Friday, 10 December 2010

Literacy and Subject Areas

I'm really pleased to see that there is talk - and action - around the importance of teaching writing and reading in subject areas from prschool to university. Most exciting is hearing that it is growing in importance as a discussion area at high school level. We have technology teachers at our intermediate, who need to be aware of the reading and writing abilities (and numeric) of their students and how they too must scaffold learning to write explanations, procedures or reports.

This UACEL webinar was a step forward for our school - a staff meeting in real time, through the internet and projected onto the screen in the staffroom.

Monday, 1 November 2010

Problem Based Learning

I'm finding out about this for school - it was introduced before I got to Mokoia and is another inquiry model. I wonder whether it is too conceptual for many of our kids?
I like the Allandale Model for inquiry because it pegs the stages to pictures - visual memory aids of the stages.

Sunday, 17 October 2010

Emerging Technologies

Westley Field impressed me at ULearn with his look at where our learning environments are going. His was the next step from that we've been hearing for the last ten years.

Thursday, 19 August 2010

Ken Robinson on Creativity

You have to watch this - compulsory viewing and encapsulates what is wrong with our current system of education.

Monday, 16 August 2010

Watch This Interview If You're A Parent

I caught a great interview on Sunday morning about how we bring up our children. As a mother of teenagers it hit a chord.

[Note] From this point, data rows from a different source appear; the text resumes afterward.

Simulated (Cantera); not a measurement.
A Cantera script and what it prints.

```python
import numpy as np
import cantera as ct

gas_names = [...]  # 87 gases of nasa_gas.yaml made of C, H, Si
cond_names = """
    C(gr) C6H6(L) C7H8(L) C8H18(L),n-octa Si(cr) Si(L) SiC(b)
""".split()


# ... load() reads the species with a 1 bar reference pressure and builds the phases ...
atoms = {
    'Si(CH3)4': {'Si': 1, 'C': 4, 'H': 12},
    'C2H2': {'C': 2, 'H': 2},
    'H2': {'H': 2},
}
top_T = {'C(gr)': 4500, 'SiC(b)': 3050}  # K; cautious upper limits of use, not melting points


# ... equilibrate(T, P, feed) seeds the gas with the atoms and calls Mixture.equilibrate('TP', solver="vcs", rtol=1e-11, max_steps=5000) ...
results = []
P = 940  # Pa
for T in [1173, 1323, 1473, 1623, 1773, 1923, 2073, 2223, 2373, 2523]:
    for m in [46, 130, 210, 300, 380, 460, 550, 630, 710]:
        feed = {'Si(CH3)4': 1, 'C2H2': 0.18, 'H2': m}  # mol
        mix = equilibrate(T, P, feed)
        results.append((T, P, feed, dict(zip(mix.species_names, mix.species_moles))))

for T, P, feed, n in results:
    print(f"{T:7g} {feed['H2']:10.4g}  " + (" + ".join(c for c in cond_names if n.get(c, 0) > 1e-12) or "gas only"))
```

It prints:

"Guyon Espiner interviews the Prime Minister's Chief Science Adviser, Sir Peter Gluckman about teenagers. He wants the government to take a new approach to teens behaving badly, so what does the science tell us and what can we do?"

Monday, 9 August 2010

Sunday, 18 July 2010

My e_classroom

My e-classroom

…Is one without walls or time frames. Already being at home sick is no hang up. Students and parents are able to access work tasks through the wiki, email and blog. A study in Howick is looking at the mobile phone as a tool for learning. I need to approve stuff in the holidays because children are still posting; writing doesn’t stop because of end of term.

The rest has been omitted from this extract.